Week 25
I wish I didn’t have to deal with the jealousies, insecurities, greed, spitefulness, anger, viciousness, and lying of loved ones in my life. They make it very difficult to find peace sometimes. They wound in a way only family can ever wound you. They attack me where I am most vulnerable. They can do it because they know my weakest spots after having spent a lifetime as my family. While I love them, I’ve discovered I have no option but to seek shelter from their storm of hatred.
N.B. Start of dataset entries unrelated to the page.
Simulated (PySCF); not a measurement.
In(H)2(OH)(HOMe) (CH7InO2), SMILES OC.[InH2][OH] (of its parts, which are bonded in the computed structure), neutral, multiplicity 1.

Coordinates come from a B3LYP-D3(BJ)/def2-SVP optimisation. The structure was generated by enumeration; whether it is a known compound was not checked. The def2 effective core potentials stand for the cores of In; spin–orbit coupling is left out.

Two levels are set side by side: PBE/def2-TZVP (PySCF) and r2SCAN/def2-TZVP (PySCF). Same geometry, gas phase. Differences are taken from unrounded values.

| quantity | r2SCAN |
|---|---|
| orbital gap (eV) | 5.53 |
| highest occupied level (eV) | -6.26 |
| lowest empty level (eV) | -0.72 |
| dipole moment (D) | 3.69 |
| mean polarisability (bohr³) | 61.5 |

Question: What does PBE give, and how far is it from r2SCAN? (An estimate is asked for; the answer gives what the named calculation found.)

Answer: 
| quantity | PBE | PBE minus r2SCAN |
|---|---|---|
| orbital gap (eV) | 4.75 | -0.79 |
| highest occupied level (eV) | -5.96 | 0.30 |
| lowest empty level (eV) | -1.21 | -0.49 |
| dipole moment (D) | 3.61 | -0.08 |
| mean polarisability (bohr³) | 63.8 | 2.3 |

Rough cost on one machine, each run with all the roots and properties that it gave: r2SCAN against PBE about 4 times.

There is nothing about my life that should cause envy or jealousy. I am not and never have been pretty. I do not and have never had much money and I have worked damn hard for what I have earned. Making ends meet has become something of an art form for me. I am not young. In fact, I get steadily older every minute. I take care of the dying while I try to help them to live. I am always tired, and often short-tempered.
I am hurt but I’m not beaten. I am down but I’m not out. I will not hang my head for even a moment, because I am the only one who has nothing to be ashamed of. I am sad for the losses, because they aren’t worth the price that’s been paid. I wonder if they will ever notice?
I know the truth. God knows the truth. My friends, the real ones, know the truth. My family, the real ones, know the truth. And if they would only take a moment to cast their negatives aside, they, too, would know the truth. I am certain they already do. They won't find the validation they are looking for because it doesn't exist where they are looking. I don't need anyone's validation but I do want vindication. I deserve it.
There will come a day when this will all be over and I will breathe a sigh of relief. I will put it all behind me and finally be free to move on as far from the dark as I can get. After all, hasn’t it been said before, “The truth shall set you free”!